A kitchen scale is a relatively small investment and truly invaluable in a baker’s kitchen. I’ve had my kitchen scale for years and have truly grown to love measuring this way. Especially if you are following the steps in our previous lesson, mise en place, and measuring out all of you ingredients before you bake! This eliminates the need to dirty up all of your measuring cups!

Measuring Cups & Spoons

Why It’s Essential: While I fully advocate for measuring ingredients by weight instead of by volume whenever possible, measuring cups do still have their uses. Many baking recipes are not written in weight measurements. I will also fully admit that there are some quick throw together recipes (ahem, late night cookies) where I use my measuring cups instead of a scale as well. Spices and extracts are also typically measured with measuring spoons instead of by weight.
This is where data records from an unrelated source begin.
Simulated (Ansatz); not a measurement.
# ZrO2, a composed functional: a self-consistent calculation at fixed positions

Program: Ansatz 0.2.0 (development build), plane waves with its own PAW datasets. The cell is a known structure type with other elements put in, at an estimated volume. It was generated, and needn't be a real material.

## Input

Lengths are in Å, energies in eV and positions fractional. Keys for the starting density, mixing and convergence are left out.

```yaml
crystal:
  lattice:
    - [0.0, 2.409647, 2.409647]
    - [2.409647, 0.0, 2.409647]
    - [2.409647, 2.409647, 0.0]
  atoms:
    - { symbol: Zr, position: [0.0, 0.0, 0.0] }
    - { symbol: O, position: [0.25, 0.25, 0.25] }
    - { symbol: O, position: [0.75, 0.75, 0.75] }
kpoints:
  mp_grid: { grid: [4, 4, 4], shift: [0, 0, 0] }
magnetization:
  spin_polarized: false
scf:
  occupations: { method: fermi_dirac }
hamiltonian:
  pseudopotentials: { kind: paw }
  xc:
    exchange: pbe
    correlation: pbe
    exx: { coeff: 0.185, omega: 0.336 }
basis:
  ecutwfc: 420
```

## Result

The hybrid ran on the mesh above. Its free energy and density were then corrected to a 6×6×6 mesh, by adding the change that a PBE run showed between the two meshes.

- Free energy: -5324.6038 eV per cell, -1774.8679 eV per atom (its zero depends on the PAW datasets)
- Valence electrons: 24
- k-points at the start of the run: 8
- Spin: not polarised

You will want to have two kinds of measuring cups: liquid measuring cups and dry measuring cups, in addition to measuring spoons. While these two styles of cups do measure the same amount by volume, they are designed to function differently. And if you are going to measure by volume you will do it most accurately by using the proper cups.

Note: We will review how to properly measure by volume in lesson #5. 

Mixer (Hand or Stand)

Why It’s Essential: A hand mixer is a fairly inexpensive investment and will get you by with most all baking uses where a mixer is called for. A stand mixer is very nice to have, especially if you are an avid baker, but it is not essential.

I’m all about making it work in the kitchen and have whipped many egg whites by hand, however there are just some baking applications where a mixer truly is needed. You will never be able to cream butter properly without a mixer. Stock your kitchen with either a hand mixer or a stand mixer. You really don’t need both.

Note: If your mixer has different attachments, they are used for different kinds of mixing.

A whisk attachment is only used when you are wanting to incorporate air and volume into your ingredients. Whisk attachments are used when recipes state things like: “whip” or “whisk”.

A paddle attachment is an all purpose mixing attachment. It is used to cream together butter and sugar and for general mixing purposes. It should be used when recipes state things like: “beat,” “combine,” or “mix together.”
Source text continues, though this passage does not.